HTML-rendering-engines live in a world where a common use for them, is to render a string of HTML where different parts of the string comes from different entities which you trust to differing degrees. LWN itself is an example of this, the text you're reading right now is a string entered by me, while the layout and rest of the window is markup and text made by LWN.
This is the reality of the situation. The same isn't true for (say) an image-viewer. It's not, infact, common to be viewing a jpg-image where the pixels in a certain part of the picture are created by one entity, and the pixels elsewhere by another entity. If it was, then yes, the situation would be parallell.
Often it doesn't matter. But sometimes it matters very much indeed. If I pay a bill by net-bank, I can enter a string that is displayed (in the net-bank) to the person receiving the payment. If it was possible for me to enter a string that would, for example, change what the recipient sees in the "amount" field, not merely the "comment"-field, that'd be a major problem.

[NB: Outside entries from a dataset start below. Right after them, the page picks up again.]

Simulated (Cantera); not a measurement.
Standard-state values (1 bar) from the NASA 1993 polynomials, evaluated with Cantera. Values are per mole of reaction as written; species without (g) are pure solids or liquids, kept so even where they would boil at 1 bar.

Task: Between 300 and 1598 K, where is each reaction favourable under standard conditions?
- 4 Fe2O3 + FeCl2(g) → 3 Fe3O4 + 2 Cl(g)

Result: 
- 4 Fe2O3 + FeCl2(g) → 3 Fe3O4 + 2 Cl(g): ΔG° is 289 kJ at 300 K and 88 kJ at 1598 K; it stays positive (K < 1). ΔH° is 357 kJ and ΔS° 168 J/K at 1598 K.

Yes, they sanitize the strings (allow only [a-zA-Z 0-9]). This reduces the attack-surface, and makes sense. But the basic principle of the attack remains: bugs in the rendering-engine may make one part of the string able to affect other parts which it shouldn't by the standard, such bugs are security-bugs.
Yes that means many bugs in rendering untrusted content are security-bugs. A bug in OpenOffice that somehow causes what is displayed on screen (for a specially crafted document) to differ from what is printed, is a security-bug. (imagine what would happen if someone read a contract on-screen, then printed and signed the paper-copy without validating that the paper-contract match the on-screen contract)